The art deal involves an $816 million cash infusion into Detroit’s pensions in exchange for transferring title to the works in the Detroit Institute of Arts, using $370 million from a group of foundations, $350 million from the state and the museum’s own money. It’s basically a sale of the art, in exchange for money to help avoid deeper cuts to the pensions, which are underfunded by $3.5 billion.

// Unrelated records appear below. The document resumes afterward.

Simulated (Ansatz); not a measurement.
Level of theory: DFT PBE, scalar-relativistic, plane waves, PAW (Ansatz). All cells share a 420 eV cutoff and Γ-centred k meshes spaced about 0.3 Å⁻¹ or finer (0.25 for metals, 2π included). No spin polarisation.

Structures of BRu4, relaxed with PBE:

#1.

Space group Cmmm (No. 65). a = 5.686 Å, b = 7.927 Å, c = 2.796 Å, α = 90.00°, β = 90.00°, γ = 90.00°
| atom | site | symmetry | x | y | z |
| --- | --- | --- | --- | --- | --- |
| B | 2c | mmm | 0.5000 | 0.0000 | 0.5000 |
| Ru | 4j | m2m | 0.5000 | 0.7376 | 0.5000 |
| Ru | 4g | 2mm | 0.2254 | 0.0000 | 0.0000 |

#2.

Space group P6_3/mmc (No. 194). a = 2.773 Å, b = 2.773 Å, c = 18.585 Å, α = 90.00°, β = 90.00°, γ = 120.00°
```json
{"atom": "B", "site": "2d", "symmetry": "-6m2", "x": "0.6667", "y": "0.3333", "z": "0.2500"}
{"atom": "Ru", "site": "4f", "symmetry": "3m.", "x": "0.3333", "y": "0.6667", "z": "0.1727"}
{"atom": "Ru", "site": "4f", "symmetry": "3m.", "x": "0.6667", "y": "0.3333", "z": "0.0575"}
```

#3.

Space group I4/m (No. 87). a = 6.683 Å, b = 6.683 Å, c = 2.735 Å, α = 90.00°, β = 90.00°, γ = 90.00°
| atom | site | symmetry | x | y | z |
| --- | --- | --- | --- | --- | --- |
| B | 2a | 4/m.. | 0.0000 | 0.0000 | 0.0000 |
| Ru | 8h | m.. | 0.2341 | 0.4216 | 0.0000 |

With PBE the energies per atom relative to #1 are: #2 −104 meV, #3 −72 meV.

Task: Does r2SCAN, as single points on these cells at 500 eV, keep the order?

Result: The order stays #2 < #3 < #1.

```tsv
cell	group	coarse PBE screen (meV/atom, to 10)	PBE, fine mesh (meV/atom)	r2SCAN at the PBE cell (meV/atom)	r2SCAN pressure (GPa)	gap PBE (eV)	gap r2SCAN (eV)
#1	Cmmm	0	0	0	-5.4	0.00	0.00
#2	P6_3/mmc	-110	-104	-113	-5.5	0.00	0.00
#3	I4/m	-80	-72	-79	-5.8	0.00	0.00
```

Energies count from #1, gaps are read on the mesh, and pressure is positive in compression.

The sticking point is that Detroit’s bondholders are a bit sore that they won’t receive the same deal. Municipal retirees are facing cuts of 4.5 percent in their pension checks, while retired police officers and firefighters are facing no cuts, though their cost-of-living increases would be diminished. But certain general bondholders face about a one-fourth cut in the value of their bonds. Other bondholders, including those with claims on specific income streams, are coming out even worse.
These latter bondholders can be expected to argue that Detroit’s plan to exit bankruptcy “unfairly discriminates” against them. Chapter 9 incorporates this concept from the better known Chapter 11: the court cannot approve a plan against the will of the creditors if it discriminates unfairly. Giving a much better deal to one group over another could be an example of that. One bond insurer insists that creditors are entitled to the value of the art and is asking Detroit’s bankruptcy judge, Steven Rhodes, to order the city to explore alternatives to the $816 million deal.
After all, pensions and bonds are just two different kinds of unsecured claims when viewed with a certain degree of abstraction.
But when viewed with a bit of reality, they are, of course, quite different.
There is no way to liquidate a city. And if the bondholders and other creditors want to recover anything from Detroit, they need to make sure that it does not become a completely failed city.
Future revenues are important, but if nobody will work for the city because it reneged on its promises and the quality of life deteriorates even more than it already has, no one will want to live there. Revenues don’t come from a vacant lot.
If nobody will live in Detroit, its assets will have no value to the creditors. This means that there are good reasons to treat workers differently from bondholders. Detroit needs workers to rebuild the city.
This actually works with both sides of the art deal: If Detroit is stripped of its art, and its employees are unhappy, its chances of regaining viability drop tremendously.
In short, it may be discrimination, but it’s not unfair.